Best Place to Hear Jazz (Washtenaw County)
Bird of Paradise
You make sure there’s toilet paper. You make sure there’re napkins. You worry about the crowd. You worry about the weather. You think about the vacuum cleaner that’s on the fritz. The kitchen, the air conditioner, who’s called in sick on the waitstaff. You think that you’re the owner, but mostly it feels like the place owns you. You think about everything except the music … until the band takes the stage.
“And it all goes away once the music starts because that’s what it’s all about — the music,” Ron Brooks said the other day, reminiscing about what it’s been like for 16 years at the helm of the Bird of Paradise, the last year of it at a new location that doubles the capacity to the 150-200 patron range.

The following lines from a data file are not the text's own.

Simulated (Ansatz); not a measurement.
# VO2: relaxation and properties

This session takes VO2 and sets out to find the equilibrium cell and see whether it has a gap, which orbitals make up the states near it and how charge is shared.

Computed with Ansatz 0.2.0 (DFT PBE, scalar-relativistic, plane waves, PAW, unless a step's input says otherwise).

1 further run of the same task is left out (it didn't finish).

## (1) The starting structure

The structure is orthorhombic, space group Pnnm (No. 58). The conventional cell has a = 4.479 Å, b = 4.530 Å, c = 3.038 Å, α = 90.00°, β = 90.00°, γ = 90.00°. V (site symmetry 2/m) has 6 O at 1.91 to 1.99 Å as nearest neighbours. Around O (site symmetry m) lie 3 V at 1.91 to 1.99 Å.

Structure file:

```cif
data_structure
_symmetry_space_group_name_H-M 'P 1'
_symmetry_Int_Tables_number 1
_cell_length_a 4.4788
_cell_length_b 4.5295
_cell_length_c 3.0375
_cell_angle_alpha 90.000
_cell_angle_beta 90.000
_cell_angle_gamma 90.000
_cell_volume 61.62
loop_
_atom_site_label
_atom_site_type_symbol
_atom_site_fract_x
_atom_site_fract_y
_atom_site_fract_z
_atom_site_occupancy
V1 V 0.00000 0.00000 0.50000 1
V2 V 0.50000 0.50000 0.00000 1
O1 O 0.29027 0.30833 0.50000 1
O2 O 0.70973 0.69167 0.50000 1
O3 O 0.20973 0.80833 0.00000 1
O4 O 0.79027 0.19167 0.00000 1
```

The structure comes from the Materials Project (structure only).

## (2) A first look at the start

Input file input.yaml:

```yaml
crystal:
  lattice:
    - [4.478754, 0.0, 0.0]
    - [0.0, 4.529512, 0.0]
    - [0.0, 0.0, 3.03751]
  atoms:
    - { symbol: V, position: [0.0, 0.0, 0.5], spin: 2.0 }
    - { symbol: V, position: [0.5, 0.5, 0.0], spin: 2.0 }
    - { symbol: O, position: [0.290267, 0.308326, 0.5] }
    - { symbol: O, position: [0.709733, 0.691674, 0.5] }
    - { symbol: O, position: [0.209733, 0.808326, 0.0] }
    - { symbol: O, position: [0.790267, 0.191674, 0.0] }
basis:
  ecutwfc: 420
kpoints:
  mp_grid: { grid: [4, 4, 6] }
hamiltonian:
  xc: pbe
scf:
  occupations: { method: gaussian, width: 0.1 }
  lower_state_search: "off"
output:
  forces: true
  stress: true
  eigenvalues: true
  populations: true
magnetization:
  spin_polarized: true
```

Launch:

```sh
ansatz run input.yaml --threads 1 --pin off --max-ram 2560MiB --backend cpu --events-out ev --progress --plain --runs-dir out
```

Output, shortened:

And what a year it’s been. Pianists Chuco Valdes, Gonzalo Rubalcaba and Brad Mehldau. Organist Joey DeFrancesco. Bassists Ray Brown and Dave Holland. Drummer Roy Haynes, one of the last drumming titans of the bebop era. Jane Bunnett and the Spirits of Havana, that multi-culti musical extravaganza. In fact, sparks flew at the new club on the very first night when the reunion of soprano saxophonist Steve Lacy and trombonist Roswell Rudd — to quote a Lacy superlative in this here solo — lifted the bandstand.
That’s been the caliber of national artists trekking to the stage of the Bird. But that’s only part of the Bird’s success. Some of the rest: the 15-piece Bird of Paradise Orchestra led by bassist Paul Keller on Mondays, bassist Brooks’ own group on Tuesdays and Thursdays, and Pete Siers’ Latin-jazz group Los Gatos on Wednesday.
And to mention a couple schedule standouts on the horizon, there’s Ray Brown’s return to the club at the end of May and David “Fathead” Newman’s gig at the end of April when he’ll play with Brooks’ group.
“It’s been like nurturing a family,” Brooks said, trying to put it all in perspective. “What you get back … what I’ve gotten back is equal to and surpasses what I’ve given. It’s been a great venue for a lot of people.”